We are hardcore Kubernetes users and contributors. We loved the automation it provides. However, as our team grew and added more clusters and microservices, capacity and resources management becomes a massive pain to us. We started suffering from a lot of outages and unexpected behavior as we promote our code from dev to production environments. Luckily we were working on our AI-powered tools to understand different dependencies, predict usage, and calculate the right resources and configurations that should be applied to our infrastructure and microservices. We dogfooded our agent (http://github.com/magalixcorp/magalix-agent) and were able to stabilize as the #autopilot continuously recovered any miscalculations we made or because of unexpected changes in workloads. We are open sourcing our agent in a few days. Check it out and let us know what you think! We run workloads on Microsoft Azure Google Kubernetes Engine and Amazon EC2 and we're all about Go and Python!

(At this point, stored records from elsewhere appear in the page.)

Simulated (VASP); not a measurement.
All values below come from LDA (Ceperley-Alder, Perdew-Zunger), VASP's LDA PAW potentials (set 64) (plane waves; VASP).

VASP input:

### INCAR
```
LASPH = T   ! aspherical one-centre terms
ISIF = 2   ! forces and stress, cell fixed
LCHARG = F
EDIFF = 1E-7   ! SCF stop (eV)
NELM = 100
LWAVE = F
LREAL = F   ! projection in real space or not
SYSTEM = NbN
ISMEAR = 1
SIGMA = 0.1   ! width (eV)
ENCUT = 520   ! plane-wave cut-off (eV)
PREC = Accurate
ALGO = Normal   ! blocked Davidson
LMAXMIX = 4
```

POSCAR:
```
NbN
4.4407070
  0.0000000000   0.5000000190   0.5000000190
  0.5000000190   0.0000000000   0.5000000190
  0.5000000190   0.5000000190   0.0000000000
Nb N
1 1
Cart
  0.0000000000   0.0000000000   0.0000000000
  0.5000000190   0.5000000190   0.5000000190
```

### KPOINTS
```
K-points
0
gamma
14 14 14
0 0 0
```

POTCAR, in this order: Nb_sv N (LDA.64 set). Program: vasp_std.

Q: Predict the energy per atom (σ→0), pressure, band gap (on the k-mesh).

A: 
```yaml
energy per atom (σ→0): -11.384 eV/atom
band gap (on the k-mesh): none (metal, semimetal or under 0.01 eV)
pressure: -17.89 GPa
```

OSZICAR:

Any advice for a k8s late-adopter to avoid the problems you had? Are we talking sheer dollars and cents of nodes, or something deeper?
Hey Kevin.
I'm the co-founder of Magalix and lived that experience as well :)
I'd recommend the following:
- Budget your CPU/memory pretty much as you budget your money. It is important to keep your team accountable for the resources you use. In k8s you enforce this by having a quota for each namespace. Use something as simple as an excel sheet mapping resources to containers.
- Make sure you look at the utilization versus what you reserved CPU and memory of your pods. If one of your team members requested, for example, 2GB memory for a pod, check if the pod is actually utilizing this requested memory. Otherwise, K8s won't be able to allocate this memory to other pods in need for it.
- Set the limits on CPU and memory as much as possible. This will protect your VMs and cluster from being hijacked by any of your containers and impact other well-behaving microservices.